A printed circuit board, or PCB, is an essential part of most electronic devices, from televisions to computers. This tutorial will help you understand a PCB’s basic anatomy, design, and assembly, along with some guidelines for helping you create your very own.  Let’s get started!

Before we begin, you may want to look up some basic concepts in electricity here on World Electronics, including fundamental electricity, circuits, voltage, connector basics, and solder 101.

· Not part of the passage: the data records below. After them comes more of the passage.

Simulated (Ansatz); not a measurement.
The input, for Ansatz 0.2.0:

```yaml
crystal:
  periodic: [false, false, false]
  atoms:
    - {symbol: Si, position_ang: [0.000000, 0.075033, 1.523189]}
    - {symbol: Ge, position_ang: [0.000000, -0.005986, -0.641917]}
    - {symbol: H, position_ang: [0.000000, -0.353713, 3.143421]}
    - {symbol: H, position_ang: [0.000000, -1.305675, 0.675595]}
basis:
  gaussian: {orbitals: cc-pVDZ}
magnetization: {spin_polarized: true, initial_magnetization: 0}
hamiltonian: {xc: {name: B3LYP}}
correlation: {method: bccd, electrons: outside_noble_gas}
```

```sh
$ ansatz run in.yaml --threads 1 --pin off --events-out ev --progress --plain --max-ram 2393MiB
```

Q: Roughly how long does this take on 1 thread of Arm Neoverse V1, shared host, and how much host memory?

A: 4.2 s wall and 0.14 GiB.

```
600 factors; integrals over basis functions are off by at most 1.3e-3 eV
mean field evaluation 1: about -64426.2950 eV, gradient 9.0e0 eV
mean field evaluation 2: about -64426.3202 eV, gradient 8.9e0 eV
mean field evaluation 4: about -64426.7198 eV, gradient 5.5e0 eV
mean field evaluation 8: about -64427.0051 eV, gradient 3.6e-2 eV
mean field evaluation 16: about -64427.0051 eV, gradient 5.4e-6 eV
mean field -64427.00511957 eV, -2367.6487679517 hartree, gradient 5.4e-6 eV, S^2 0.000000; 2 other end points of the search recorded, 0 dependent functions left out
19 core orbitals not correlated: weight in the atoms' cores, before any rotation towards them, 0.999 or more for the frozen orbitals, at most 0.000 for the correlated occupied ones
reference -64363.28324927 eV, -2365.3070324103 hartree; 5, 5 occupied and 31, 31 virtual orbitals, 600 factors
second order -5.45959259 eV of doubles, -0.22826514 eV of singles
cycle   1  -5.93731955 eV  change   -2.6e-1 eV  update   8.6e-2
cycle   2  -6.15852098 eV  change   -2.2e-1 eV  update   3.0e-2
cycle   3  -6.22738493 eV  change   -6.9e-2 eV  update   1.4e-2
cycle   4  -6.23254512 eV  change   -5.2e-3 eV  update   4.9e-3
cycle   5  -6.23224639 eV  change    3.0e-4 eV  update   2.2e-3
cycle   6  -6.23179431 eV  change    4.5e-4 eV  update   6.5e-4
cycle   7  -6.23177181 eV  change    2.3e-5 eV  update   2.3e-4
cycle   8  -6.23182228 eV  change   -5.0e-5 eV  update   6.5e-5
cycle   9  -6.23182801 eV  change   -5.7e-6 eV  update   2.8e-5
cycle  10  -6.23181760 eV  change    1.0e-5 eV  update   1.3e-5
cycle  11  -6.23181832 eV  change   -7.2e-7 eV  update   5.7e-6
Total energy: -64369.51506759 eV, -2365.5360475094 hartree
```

PCBs can also be referred to as “printed wiring boards,” or “printed wiring cards.” These labels recall the earlier versions of PCBs, when a tangle of point-to-point wiring, meticulously constructed, served as the circuitry.  This jumble of wires suffered from frequent short-circuiting and breakdowns at wire junctions once the insulation on the wires began to wear thin and crack.

PCB Basics

The more recent boards have benefited from the creation of wire wrapping. This process wraps a tiny gauge wire around the post of each connection point, resulting in a secure, durable and yet easily changeable connection. Also, a move away from bulky vacuum tubes and relays to more compact and dependable silicon and integrated circuits led to a decrease in both size and price of electronic components.  An uptick in demand for more portable consumer electronics pushed for the development of even more compact solutions to bring to market. Enter the PCB.

The “B” in PCB, as we know, stands for “board.” It is a rigid (mostly) board with a roadmap of lines and pads connecting with one another. The PCB’s function is to allow signals and power to be routed between physical devices. Solder (pronounced “sodder”) is the element helping this process along, a metal (and strong mechanical adhesive) conducting the electrical connections from the surface of the PCB to the electronic components.

PCBs consist of multiple layers of various materials laminated together into a single object.  Let’s dissect one now, beginning with the center and working our way to the surface.

At the very heart of the PCB is its base (also called the substrate.) Typically, this is made of fiberglass, and the most common name for it is FR4. This is the backbone of the PCB, giving it rigidity, heft, and thickness. More flexible PCBs are available, made from high-temperature plastic, such as Kapton.

Less expensive PCBs contain less-dependable materials such as epoxies and phenolics and dominate the low-end consumer electronic market. The telltale sign of these PCBs is a noxious odor when soldering to it. Because of their low thermal decomposition temperature, one must be careful with the soldering iron, as prolonged, careless contact will result in smoke, char, and delamination of the board.

Working our way out from the base, we encounter a layer of thin copper foil. PCBs usually contain this foil on both sides, called “double-sided PCBs” or a “two-layer board.” However, a PCB can have up to sixteen or more layers of copper foil.  Lower-end gadgets tend to have just one side of copper.

Most PCBs contain one ounce of copper per square foot, depending on the job. Higher power demands use heavier, two- and three-ounce copper. When measuring for thickness, each ounce per square translates to roughly 35 micrometers (1.4  thousandths of an inch) thickness.

Sitting on top of the copper foil layer is the solder mask layer. Solder mask helps insulate the copper from any accidental contact with other metal, solder, or potential conductive bits. This layer is also a safeguard against solder jumpers and helps users to solder the correct places.

While green is commonly used for solder mask, some boards utilize other colors such as; red, purple, and white.

Finally, we’ve reached the topmost layer of our PCB- the silk screen layer. Here, you can add letters, numbers, and symbols that serve as a roadmap for easier assembly and greater understanding of the board itself. Silkscreen labels can indicate each pin or LED’s function, for example.

You will see white silk screen most often, but a variety of ink colors are utilized. Expect to find only one color in use on a single board.

Now it’s time to have some fun.  Try your hand at designing your own PCB! A few tips to get you started:

  1. Find an inexpensive CAD package for PCB design.
  2. Check out other people’s layouts and see what has worked for them
  3. Practice, practice and practice some more.

4.Go easy on yourself.  The boards will never be without some problems.

  1. Maintain a coherent schematic above all!